UPDATE: APRIL FOOLS’! BELOW READ OUR 2014 APRIL FOOLS’ JOKE:
After 12 years of serving Berlin’s expat community in English, we’re finally going native. Following a meeting of our board of shareholders, publishers and managing directors and after extensive consultation with the business and editorial teams, Exberliner has decided that, from the beginning of May on, the magazine’s entire output – both print and online – will be available in German. Although we’re planning to run a couple of “transitional” issues, with articles alternating in German and English, we’re aiming to publish exclusively auf deutsch as of September 1. The changes will be adopted by every department of Exberliner: after this summer, we will no longer be accepting advertising featuring English copy.
We are committed to making the transition as smooth as possible; therefore, in addition to enrolling our existing staff members in intensive German courses, we’ll be hiring a team of professional German editors, and are proud and excited to be opening our editorial content to German-language contributions.
It was not an easy decision to make, and obviously we know we’re taking on a more competitive market, but despite the risks it seemed like a logical step to take. Our reader surveys have shown that some 70 percent of Exberliner readers are fluent in German, and that as many as 30 percent are actually German themselves. Furthermore, the recent de facto merger of Tip and Zitty magazines under the roof of a single publishing house (Zippy?) has made it painfully clear that Berlin needs more quality German journalism. Our decision is also part of a wider initiative – we’re partnering with the Goethe Institute to promote German to foreigners inside Germany. As Berlin’s leading international publication, the institute felt that we were the ideal partners for the campaign.
But that’s not the main reason why we’re making the switch. As our chief editor Nadja Vancauwenberghe put it, “It’s a matter of principle. We’ve decided that we can no longer put out an English-only magazine when the city is gentrifying at such an alarming rate. English magazines are just another way of marginalising Berlin’s native communities. We think that’s wrong. Basically, we’re drawing the natural and honest conclusion from our slogan: SAVE BERLIN,” she added, referring to the magazine’s 2009 conference and ongoing campaign to address the city’s problems creatively.
“We don’t want to be part of the problem,” added web editor Walter Crasshole. “Sometimes it feels like German is a dying language in this city we love. Why do Germans always answer in English when you make the effort to say something in German? It’s sad that there are, apparently, so many English speakers in the city that they feel like this is the only way they can communicate in their own capital.”
“I’ve been learning German ever since I arrived here five years ago, and I think everyone who lives here should too,” he also said.
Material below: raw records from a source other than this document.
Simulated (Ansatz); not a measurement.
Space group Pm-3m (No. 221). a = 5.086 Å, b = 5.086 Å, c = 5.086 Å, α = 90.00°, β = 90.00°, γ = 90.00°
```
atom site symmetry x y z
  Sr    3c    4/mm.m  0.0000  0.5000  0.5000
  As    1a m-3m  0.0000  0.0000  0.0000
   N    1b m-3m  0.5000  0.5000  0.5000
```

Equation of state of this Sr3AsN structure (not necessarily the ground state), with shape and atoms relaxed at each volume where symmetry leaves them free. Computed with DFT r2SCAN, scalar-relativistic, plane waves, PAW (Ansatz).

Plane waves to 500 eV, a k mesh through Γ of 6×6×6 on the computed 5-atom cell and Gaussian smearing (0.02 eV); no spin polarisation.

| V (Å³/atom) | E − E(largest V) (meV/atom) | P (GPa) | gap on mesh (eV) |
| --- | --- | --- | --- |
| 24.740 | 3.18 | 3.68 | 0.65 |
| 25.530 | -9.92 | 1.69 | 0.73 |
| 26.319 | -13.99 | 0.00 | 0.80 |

Finally, we have to mention another decisive factor in our decision: the debate sparked by the infamous “Sorry, no German!” rant we published in February last year. We don’t mind admitting it got us thinking – as many readers pointed out in the comments section – are we being a bit hypocritical? If there is a problem with too many expats not bothering to learn German when they settle in the city, isn’t it partly our fault? That’s a question we’ve been avoiding for too long now.
So to all our faithful readers: thanks for all your support – now it’s time to learn your der die das!
UPDATE: APRIL FOOLS’!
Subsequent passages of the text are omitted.